This project focuses on fault detection in sensor data, leveraging a Python-based machine learning model for analysis and inference. Additionally, it showcases model deployment via a Docker-based Flask web server, enabling request handling and server interaction. Key features and processes within the project include:
- Data Preprocessing: Implementation of data cleaning and preparation for analysis.
- Model Training: Development of machine learning algorithms for pattern recognition.
- Model Inference: Application of the trained model to new data for fault detection.
- Model Deployment: Deployment of the model using a Docker container and Flask web server.
- CI/CD Pipeline: Integration of Continuous Integration and Continuous Deployment using Azure DevOps, including automated push to Azure Container Registry.
- Unit Testing: Ensuring code quality and functionality with Pytest.
- Logging: Utilization of the Python Logging Module for efficient tracking and debugging.
- API Interaction: Demonstration of sending requests to the Flask server and receiving responses.
- Python 3.8
- Docker (for Docker-based setup)
- PyCharm or Visual Studio Code (for IDE-based setup)

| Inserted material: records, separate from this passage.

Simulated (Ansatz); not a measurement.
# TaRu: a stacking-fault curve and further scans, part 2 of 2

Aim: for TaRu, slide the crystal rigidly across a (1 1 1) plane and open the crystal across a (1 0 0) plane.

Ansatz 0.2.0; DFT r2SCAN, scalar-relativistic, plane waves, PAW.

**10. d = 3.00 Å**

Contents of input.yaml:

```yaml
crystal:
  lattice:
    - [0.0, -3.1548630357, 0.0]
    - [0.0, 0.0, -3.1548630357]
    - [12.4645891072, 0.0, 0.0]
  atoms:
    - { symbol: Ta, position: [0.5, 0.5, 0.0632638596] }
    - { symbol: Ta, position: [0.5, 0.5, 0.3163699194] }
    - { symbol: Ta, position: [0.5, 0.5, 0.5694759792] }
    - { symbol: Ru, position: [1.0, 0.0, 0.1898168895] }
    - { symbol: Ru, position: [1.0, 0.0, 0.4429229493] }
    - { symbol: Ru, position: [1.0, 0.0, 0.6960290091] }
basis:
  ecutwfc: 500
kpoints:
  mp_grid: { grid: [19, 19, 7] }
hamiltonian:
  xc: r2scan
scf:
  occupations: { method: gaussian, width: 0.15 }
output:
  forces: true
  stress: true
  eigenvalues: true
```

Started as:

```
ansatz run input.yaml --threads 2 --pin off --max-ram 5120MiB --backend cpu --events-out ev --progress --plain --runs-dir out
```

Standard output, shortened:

To run the project from shell/locally , navigate to the project directory and set the PYTHONPATH:
cd sensor_fault_detection
export PYTHONPATH="${PYTHONPATH}:$(pwd)"
There is a data folder in the project root: sensor_fault_detection directory
- add data files historical_sensor_data.csb and latest_sensor_data.csv to data folder
- add model.ipynb to notebooks folder
Install the required packages:
pip install -r requirements.txt
Running the main script:
python src/main.py
Running the tests:
pytest
Running the Flask server:
python src/app/app.py
Keep server running, open another prompt, go to project root, setup python path like above and make example request for model inference:
python src/app/request.py
To build and run the project using Docker:
docker build -t sensor_fault_detection .
docker run -p 80:80 sensor_fault_detection
Keep server running, open another prompt, go to project root, setup python path like above and make example request for model inference:
python src/app/request.py
To run the project using an IDE, first set the working directory to project root
then run any of the files in the src
directory.
- to run the main script, set the working directory to project root and run
main.py
in thesrc
directory. - run app.py in the app directory to start the flask server.
- run request.py in the request directory to make a request to the flask server.
The CI/CD pipeline is implemented using Azure DevOps. The pipeline is triggered when a new tag is pushed to the repository. The pipeline builds the Docker image and pushes it to the Azure Container Registry. The pipeline is defined in the sensor_fault_detection.yaml
file.
process given below:
- Create a new tag in gitlab
- Pipeline will be triggered and build the docker image
- Push the docker image to azure container registry
- Kubernetes or app service will be deployed with the latest image
The project is structured as follows:
sensor_fault_detection
├── config
│ ├── log_config.py
├── data
│ ├── historical_sensor_data.csb
│ ├── latest_sensor_data.csv
├── models
│ ├── model.joblib
├── notebooks
│ ├── model.ipynb
├── src
│ ├── app
│ │ ├── app.py
│ ├── request
│ │ ├── request.py
│ ├── init.py
│ ├── main.py
│ ├── machine_learning
│ │ ├── inference.py
│ │ ├── model.py
│ │ ├── data_preprocessing.py
├── tests
│ ├── test_data_preprocessing.py
│ ├── test_model_training.py
├── Dockerfile
├── README.md
├── requirements.txt
├── .gitignore
├── sensor_fault_detection.yaml
The project consists of the following components:
- config: Contains the configuration files for the project. Logging, Database, Blob Storage, etc.
- data: Contains the historical and latest sensor data.
- models: Contains the trained model.
- notebooks: Contains the Jupyter notebook used for model training.
- src: Contains the source code for the project.
- app: Contains the Flask web server for handling requests.
- request: Contains the script for making requests to the Flask server.
- init.py: Contains the initialization code for the project.
- main.py: Contains the main script for the project.
- machine_learning: Contains the machine learning code for the project.
- inference.py: Contains the code for making inferences using the trained model.
- model.py: Contains the code for training the model.
- data_preprocessing.py: Contains the code for preprocessing the data.
- tests: Contains the unit tests for the project.
- Dockerfile: Contains the Dockerfile for the project.
- README.md: Contains the project overview and setup instructions.
- requirements.txt: Contains the required packages for the project.
- sensor_fault_detection.yaml: Contains CI/CD pipeline to push the container image to azure container registry through azure devops/ gitlab tag push.
The project has logging for the main model building and inference tasks implemented using the Python logging module. The logs are stored in the logs
directory which is created once the main script is run.
TODO: Add logging to the Flask server. Can be done using the Flask logging module.
TODO: Add logging to the unit tests. Can be done using the pytest logging module.